Individuals tied to Giuliani probe in SDNY plead not guilty
Four men were charged last week in a case involving campaign finance violation.
Two individuals charged in connection with an alleged scheme to circumvent federal laws against foreign campaign donations pleaded not guilty before a judge in the Southern District of New York on Thursday afternoon.
David Correia and Andrey Kukushkin -- who appeared in court Thursday -- were charged along with Igor Fruman and Lev Parnas, who have ties to President Donald Trump's personal attorney Rudy Giuliani.
Central to the campaign violation scheme were Parnas and Fruman, who were also reportedly working with Giuliani on investigating the president's political opponent in Ukraine, but only Correia and Kukushin made the initial court appearance in the New York Thursday. The arraignment for Parnas and Fruman has been delayed until next Wednesday.
Manhattan federal prosecutors at the hearing said they're expected to turn over "mulitple gigabytes" of evidence that allegedly ties associates of Trump and Giuliani to a scheme to skirt around federal laws against foreign campaign donations and funnel the funds for campaign donations.

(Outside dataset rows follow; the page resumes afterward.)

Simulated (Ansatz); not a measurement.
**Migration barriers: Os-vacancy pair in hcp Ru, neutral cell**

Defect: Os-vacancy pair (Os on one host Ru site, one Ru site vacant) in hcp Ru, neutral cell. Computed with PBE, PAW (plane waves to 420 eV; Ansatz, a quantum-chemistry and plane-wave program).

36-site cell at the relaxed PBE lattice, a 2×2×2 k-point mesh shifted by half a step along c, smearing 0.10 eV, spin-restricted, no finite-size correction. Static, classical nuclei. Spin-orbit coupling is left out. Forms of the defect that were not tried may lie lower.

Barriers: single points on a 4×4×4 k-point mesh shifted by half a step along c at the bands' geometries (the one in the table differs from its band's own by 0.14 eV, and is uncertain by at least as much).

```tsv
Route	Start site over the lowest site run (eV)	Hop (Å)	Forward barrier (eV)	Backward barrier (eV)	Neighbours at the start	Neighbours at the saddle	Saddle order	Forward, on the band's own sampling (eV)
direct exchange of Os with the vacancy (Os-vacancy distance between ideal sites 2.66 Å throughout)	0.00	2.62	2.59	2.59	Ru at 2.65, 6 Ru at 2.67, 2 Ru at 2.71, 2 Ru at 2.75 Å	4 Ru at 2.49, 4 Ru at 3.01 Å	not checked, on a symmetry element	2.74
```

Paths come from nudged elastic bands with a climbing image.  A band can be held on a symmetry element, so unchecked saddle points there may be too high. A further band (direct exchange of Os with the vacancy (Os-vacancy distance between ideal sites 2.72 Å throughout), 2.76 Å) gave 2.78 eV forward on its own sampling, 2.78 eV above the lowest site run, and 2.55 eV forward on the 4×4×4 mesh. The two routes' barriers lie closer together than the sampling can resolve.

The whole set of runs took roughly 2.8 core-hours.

Correia's attorney Jeffrey Marcus and William Harrington declined to comment after the brief court appearance.
Since the indictment, Giuliani has acknowledged receiving $500,000 in payments for work he did with Parnas. Giuliani told ABC News that he was retained by Parnas' business "Fraud Guarantee" to do consulting work and insisted that any money he took came from domestic, not foreign sources.
Trump has denied knowing Parnas and Fruman specifically, though he is pictured with the two at multiple events. Fruman and Parnas have reportedly played a significant role in helping with Giuliani's efforts in Ukraine to investigate former Vice President Joe Biden's son, Hunter Biden.
The indictment outlines a "foreign national donor scheme" alleging the men "conspired to circumvent the federal law against foreign influence by engaging in a scheme to funnel foreign money to candidates." The indictment, details how the four defendants allegedly funneled "$1-2 million" from a Russian donor into the U.S. political system between June 2018 and April of this year.
Additionally, Parnas and Fruman allegedly made a series of illegal straw donations that included a $325,000 donation to the pro-Trump Super PAC America First Action, and prosecutors allege that the two violated the law by falsely reporting the origin of those funds as under the name of their newly-created company Global Energy Producers.
In the indictment, prosecutors also outline an alleged scheme by Parnas and Fruman to raise $20,000 for a "then-sitting U.S. Congressman," who "had also been the beneficiary of approximately $3 million" from America First Action during the 2018 midterms. According to the indictment, Parnas allegedly met with the congressman and sought his "assistance in causing the U.S. government to remove or recall the then-U.S. Ambassador to Ukraine," Marie Yovanovitch.
The indictment doesn't name the congressman, but the description matches ABC News' reporting that Rep. Pete Sessions, R-Texas, had benefited from $3 million in backing from the super PAC during the 2018 cycle, and that during the same month that Parnas raised funds for Sessions, Sessions wrote a letter calling for Yovanovitch's immediate removal.
Sessions has since been subpoenaed as part of the Southern District's probe and he told ABC News that he is fully cooperating with investigators.
Giuliani is not named in the indictment, but as ABC News has previously reported, the business relationship between the president's personal lawyer and Parnas and Fruman is the subject of the ongoing criminal investigation being conducted by federal authorities in New York, with a primary focus on whether there were any criminal violations of the Foreign Agent Act in Giuliani's representation of foreign entities.
Fruman and Parnas were arrested last week at Dulles International Airport with one-way international tickets, according to a prosecutor from the Southern District of New York, where Parnas and Fruman face charges. It was later reported that the men had dined with Giuliani in the Trump International Hotel in Washington a few hours before their flight.
Parnas and Fruman appeared before a judge in the Eastern District of Virginia the next day where the judge agreed to a bail package which included a $1 million bond for each defendant, the surrender of travel documents and passports, GPS monitoring and home detention.
As of Wednesday evening, Fruman had met the bond requirements and was no longer in the custody of the Alexandria, Virginia, jail. Parnas remained in custody.
The judge set $1 million bond or $100,000 cash for Kukushkin, who posted the cash alternative. Kukushkin was ordered to turn over his two passports and will be under home detention once he returns to California. Correia, arrested in New York on Wednesday, was released under the same bail conditions set at his first court appearance on Wednesday.
Next court date for Correia and Kukushkin has been set for Dec. 2.